When I was promoted to master sergeant in 1960, my boss picked me to go the NCO Academy in Orlando, Fla., for the five-week course where only the top 5 percent of the Air Force personnel are sent. I knew I was not in the top 5 percent, and I had my doubts of passing this course. I was told that it was very tough.

My boss told me not to worry, that I would come out smelling like a rose. That was easy for him to say.

I drove cross-country to Florida, worrying all the way about what I would say to everyone who thought I was so smart in my printing career if I failed this course. I drove into the large parking lot in front of the academy at McCoy Air Base, Orlando, Fla., where all the new members of this class of 155 men and 1 lady were greeting each other.

Standing in the middle of the parking lot with his instructors was a major who was in my outfit overseas in 1955, and he was now a colonel.

He came over and took my hand and said to his men, “Guys, I want you to meet Sgt. Vanover, the best printer in the Air Force.”
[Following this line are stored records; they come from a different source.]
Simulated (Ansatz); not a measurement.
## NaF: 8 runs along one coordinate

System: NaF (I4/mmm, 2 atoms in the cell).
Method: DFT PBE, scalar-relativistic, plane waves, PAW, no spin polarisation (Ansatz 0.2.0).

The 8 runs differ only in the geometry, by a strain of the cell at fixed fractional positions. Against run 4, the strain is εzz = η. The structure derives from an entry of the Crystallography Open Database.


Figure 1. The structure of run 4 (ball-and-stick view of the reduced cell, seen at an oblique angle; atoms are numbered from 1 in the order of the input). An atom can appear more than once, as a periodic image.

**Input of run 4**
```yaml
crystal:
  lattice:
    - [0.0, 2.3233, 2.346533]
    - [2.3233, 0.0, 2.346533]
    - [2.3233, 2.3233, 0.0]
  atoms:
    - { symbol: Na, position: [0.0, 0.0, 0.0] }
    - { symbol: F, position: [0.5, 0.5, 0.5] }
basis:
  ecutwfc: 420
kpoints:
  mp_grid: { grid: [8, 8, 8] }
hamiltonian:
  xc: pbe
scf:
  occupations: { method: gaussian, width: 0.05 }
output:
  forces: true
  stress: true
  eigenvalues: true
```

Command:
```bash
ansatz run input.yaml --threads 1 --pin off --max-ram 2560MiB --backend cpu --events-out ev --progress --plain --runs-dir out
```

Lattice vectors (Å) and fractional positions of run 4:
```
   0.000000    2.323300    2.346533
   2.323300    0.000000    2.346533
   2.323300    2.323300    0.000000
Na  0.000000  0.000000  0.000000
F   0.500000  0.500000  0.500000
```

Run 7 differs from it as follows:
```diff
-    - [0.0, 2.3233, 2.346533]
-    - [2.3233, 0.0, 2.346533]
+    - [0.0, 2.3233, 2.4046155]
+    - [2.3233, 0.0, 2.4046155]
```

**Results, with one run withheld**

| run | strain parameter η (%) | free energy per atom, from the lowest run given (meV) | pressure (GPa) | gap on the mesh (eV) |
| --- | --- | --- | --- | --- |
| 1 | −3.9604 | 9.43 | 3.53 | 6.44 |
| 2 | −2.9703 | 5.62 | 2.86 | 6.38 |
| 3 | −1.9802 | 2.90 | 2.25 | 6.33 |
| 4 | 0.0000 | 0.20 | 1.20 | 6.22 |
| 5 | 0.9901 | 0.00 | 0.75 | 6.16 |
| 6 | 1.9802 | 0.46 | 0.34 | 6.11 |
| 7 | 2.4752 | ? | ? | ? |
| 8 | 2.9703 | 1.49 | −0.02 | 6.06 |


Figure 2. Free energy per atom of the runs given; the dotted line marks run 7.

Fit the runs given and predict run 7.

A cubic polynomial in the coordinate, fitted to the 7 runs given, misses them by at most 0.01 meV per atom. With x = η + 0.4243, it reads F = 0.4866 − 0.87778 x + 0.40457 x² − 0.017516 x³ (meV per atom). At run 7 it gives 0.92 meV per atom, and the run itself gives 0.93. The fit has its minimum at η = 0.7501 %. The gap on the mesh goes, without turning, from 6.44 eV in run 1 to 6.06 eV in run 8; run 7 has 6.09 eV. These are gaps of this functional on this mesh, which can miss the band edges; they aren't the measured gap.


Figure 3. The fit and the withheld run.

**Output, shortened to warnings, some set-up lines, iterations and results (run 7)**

He took me aside and said, “ Van, you see those 25 men standing over by themselves? They are the crewmembers of Air Force One, and are said to be the smartest and sharpest airmen in the Air Force. My men tell me they think they are better than anyone else, and think they will give us trouble. I am making you their flight leader. I have seen how you marched our troops overseas in parades, and I think you’re the man for the job.”

I almost passed out. He said, “You will fall them out every morning for roll call, march them to the mess hall, then back to class, and march them everywhere we go during the day.”

I went over to them and told them who I was, the base I was stationed, and my career field as the NCOIC of printing for all the military Air Transport bases west of the Mississippi River. I thought this would impress them, but I could not tell.

We would have two men to a room, and I picked the only southern man in the group to be my roommate, a T/Sgt Fields from West Virginia. I knew only about two percent of all Air Force personnel would understand marching or the commands I would be giving them.

I had a list of all their names and I read it over many times that night so as not to look bad in the morning at roll call.

At 5:00 the next morning, I rang the bell in the wing that my flights were quartered for them to start the day, shave, bathe, clean their small rooms and fall out for roll call.

Everything went smoothly until I asked them if anyone had marched in formation lately. No one raised a hand, and I found out that this elite group had not marched since basic training years ago, and I knew I was in big trouble.

I asked the tall men to be in the front and the shorter men to go to the rear. I gave them some easy commands, and we started off to the mess hall.

They looked really bad, most were not in step, and they were bobbing up and down while marching. I’ve never seen anything like it. I knew I had to do something to get them to march better. The other four flights were making fun of us.

My flight did not understand the command of marching anywhere, let alone in parade, which we would have almost every day. I thought this would be my hold over them.

The first day in class was short. I got my flight together and told them I could teach them to be good marchers if they really wanted to be. They did not want the other flights to make fun of them.

I took them to the parade grounds and worked with them for a couple of hours until dinnertime. As we marched to the mess hall they were all in step and did not bob up and down for the first time.

The second morning roll call, they were all happy and obeyed my commands every time. We looked pretty good marching to the mess hall, and the other four flights could not understand what had happened to our flight. Now they were looking bad, and my men were eating it up.

We did extra marching every day from then on.

My flight and I were getting along great. I was helping them out with military marching. Each man would be graded in his marching of our flight. I had different men marching us to the mess hall, and then to class.

My men were loving it, and all this time they were helping me with some of the classes I had a little trouble with.

We had a softball game every week, and this was my area. We played 5 games. I pitched for my team and had 13 RBIs and 4 homeruns.

The last week there the best players from the five flights were picked to play against the instructors, and I was picked to pitch for our team. I was batting clean up, the bases were loaded, and I hit my fifth homerun, and we won the game 17 to 7.

My flight won the award for having the best marching flight.

Our last couple of hours on base, as we were saying out good-byes, my flight called me over to them, and the sergeant in charge told me he had never seen such a change come over a group of men in such a short time.

He said they would never forget what I did for them, and they all gave me a hug. The commander of the academy was watching us saying our good-byes and came over to me.

He said, “ Van, I did not tell you, but your boss called me before you got here and told me you did not think you were good enough for the academy. He told me to give you the hardest task that I could find for you, and that’s the reason you got Air Force One’s crew.

“My instructors thought they would give you a hard time. I want to thank you for the way you handled them, and I want to say you guys really kicked our butts in softball.”

In my next 12 years before I retired, I ran into a lot of these men all over the world. I wrote to T/ Sgt. Fields, my roommate from West Virginia, until he passed away last year.